Tuesday, 28 June 2011

All the embarrassing things that have ever happened to me

Well maybe not quite all, but certainly a pertinent few:
  1. Donning my brand new double buckled patent faux snakeskin pointy toed boots, I left the house feeling hot to trot. coming down the escalator at Manor House station, toe got stuck at the bottom and I fell landing face down splayed out in the hall at the bottom wishing the earth to swallow me up while fellow passengers walked around me.

  2. Walked down the main street from our holiday cottage in Padstow towards the beach with my long skirt tucked into my knickers. It was a hot day with no breeze and clearly couldn't tell. When I was almost there an old lady stopped me and let me know.

  3. Shaking hands to greet a man who came for a meeting at work I was shocked at their glacial temperature, almost involuntarily I said, "oh, cold hands", "but warm heart," was his retort. When I came back from the meeting I was greeted by a chorus of Ooo matron and blushed bright red realising how our initial exchange clearly sounded.

Saturday, 25 June 2011

Cinders Won't Be Going to the Ball

The promise of more tickets to the Olympics gave the glimmer of hope that perhaps still there was a chance to be there. So before work yesteday logged onto the site to find something. Ridiculously, they hadn't removed all the sold out events, so you had to trawl through all the pages of no availability to find where the gaps were. No athletics. No swimming. No gymastics. No cycling. No table tennis. No basketball. No fencing. No anything that I really wanted to watch. Thought about things that I wouldn't mind to go and see just to be in the stadiums. Boxing (don't even really agree with this as a sport), but you would have to pay £75, or £95 per ticket and I didn't really want to go alone, so would have to buy 2. And it was at the Excel Centre. Not really in the Olympic park, not a new building, not a sport I really want to watch, why would I want to spend that kind of dough? Weight lifting? Not really. Wrestling? No. Did manage to get a set of tickets at Wembley for my sis and her family to watch football, but since she didn't want to pay top dollar either it had to be women's football (apologies for being disparaging about women's football).

And they said that in this round you were actually buying tickets not being in a lottery - it was first come first served. Suprised then, that at the end of the payment it said we will let you know in a weeks time if your application has been successful.

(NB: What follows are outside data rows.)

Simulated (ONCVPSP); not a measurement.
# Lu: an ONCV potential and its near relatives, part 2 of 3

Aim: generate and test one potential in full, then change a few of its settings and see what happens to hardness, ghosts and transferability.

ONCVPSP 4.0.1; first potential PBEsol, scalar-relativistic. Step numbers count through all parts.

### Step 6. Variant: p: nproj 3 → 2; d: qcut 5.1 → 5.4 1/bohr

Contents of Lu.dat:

It really has been a mega shambles and makes me want to boycott the whole event. The news yesterday said only 7% of London families had any tickets. No suprise then that I don't know a single person who has been successful in securing tickets. I only know of people through other people who have been lucky. Also that for some of the most popular events only 55% of the tickets were even available. They should have given less to corporate sponsorship and sold them to the public since the public is clearly keen to attend.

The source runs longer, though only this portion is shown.